The poor audio quality can be seen as desired feature btw. It brings a certain lofi or warmth with it.





“The two things that really drew me to vinyl were the expense and the inconvenience”

https://cartoonstockart.com/featured/the-two-things-that-rea...


The sad thing is that's pretty accurate.

I do value the inconvenience. When I put an album on, I put an album on. I don't hit next, random, go wandering off down rabbitholes. I put the album on.

And I do see the cost as a feature, somewhat. It feels like I got something for my money, in a way that paying for a zip doesn't.


That is what still draws me to the movie theater. I'm stuck there for a 2+ hour experience I can't push pause on.

Vinyl is big, which makes for a nice display of album art. 50% of vinyl buyers don’t own a record player. People play their convenience and high quality digital music, while displaying the vinyl albums as decorations.

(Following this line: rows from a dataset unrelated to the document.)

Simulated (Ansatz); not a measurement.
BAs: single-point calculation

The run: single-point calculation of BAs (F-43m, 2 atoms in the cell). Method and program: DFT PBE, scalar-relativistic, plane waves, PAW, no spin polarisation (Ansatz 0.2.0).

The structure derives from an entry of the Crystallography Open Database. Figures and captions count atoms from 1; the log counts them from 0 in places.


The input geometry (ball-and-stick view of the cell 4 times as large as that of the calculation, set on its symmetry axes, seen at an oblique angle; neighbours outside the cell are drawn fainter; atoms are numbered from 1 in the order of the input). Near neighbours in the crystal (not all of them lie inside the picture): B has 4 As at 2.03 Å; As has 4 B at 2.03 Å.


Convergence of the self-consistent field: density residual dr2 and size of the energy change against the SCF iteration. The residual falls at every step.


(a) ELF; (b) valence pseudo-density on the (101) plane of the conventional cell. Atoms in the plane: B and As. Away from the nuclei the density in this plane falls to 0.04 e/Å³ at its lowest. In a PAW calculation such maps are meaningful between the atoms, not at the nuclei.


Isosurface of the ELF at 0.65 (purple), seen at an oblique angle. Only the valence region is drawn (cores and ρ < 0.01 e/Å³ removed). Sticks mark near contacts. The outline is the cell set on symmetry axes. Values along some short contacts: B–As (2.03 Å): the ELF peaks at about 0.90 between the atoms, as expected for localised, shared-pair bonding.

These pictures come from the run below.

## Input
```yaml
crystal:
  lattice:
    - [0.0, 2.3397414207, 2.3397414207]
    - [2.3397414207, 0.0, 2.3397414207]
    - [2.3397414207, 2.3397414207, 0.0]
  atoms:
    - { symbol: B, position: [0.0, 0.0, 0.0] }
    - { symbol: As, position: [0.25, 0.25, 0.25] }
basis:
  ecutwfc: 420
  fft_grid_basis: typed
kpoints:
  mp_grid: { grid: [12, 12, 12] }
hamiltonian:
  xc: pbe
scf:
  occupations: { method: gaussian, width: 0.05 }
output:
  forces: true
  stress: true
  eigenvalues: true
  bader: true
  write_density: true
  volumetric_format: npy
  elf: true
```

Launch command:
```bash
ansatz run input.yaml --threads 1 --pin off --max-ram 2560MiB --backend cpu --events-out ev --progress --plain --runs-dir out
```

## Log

https://www.musicbusinessworldwide.com/50-of-vinyl-buyers-do...


I just released an album on cassette and definitely has _not_ poor audio quality. Anyway I remember a lot of releases with poor audio quality too, but this is more the problem of the production and not the cassette itself. All studio recordings back in the days were made with the same tape material, ferro oxid, sames as a Type I cassette.

Vinyl is nowhere near as inconvenient as tapes and sounds way better. And I say this as someone who used to lug around big bags of 12" records as a DJ! It's pretty annoying, but it's still better than having to rewind, and deal with the appalling durability of cassettes!

> Vinyl is nowhere near as inconvenient as tapes

Bringing your own mixtape to a party or a bar or a friend’s car was a thing. Bringing a stack of records seems much less convenient.


I don't do either, but, on the face of it, actually DJing and bringing a random mixtape to a party seem to have very different requirements.

Digital seems to have solved both, though.


Nothing has managed to capture the mixtape model. A tangible object made with care you could give as a gift and was unique and valuable. CDs got close but people didn’t have the gear to make them until mp3s had arrived and overshadowed them. Plus CDs with handwritten tracklists didn’t feel as nice as tapes and blank CDs were invariably ugly.

Music as an object is a thing and playlists are in no way the same. You can’t even control the music on a playlist as it’s in the gift of the streamer.


I think the qualities of a cassette mentioned have clearly helped with the mixtape model. But I can't help but wonder if it wasn't also a product of that particular era.

It certainly depends on geographical zones, too, but I remember people burning audio cds for quite a while, and taking them on the go with portable players. This was quite widespread before portable mp3 players became common.

Hell, where I grew up, cassettes were still in regular use until the end of the 90s, and mixtapes had grown increasingly rare.


I kind of regard physical media, and especially analog media, as merch these days. And to be honest, they're a great kind of merch.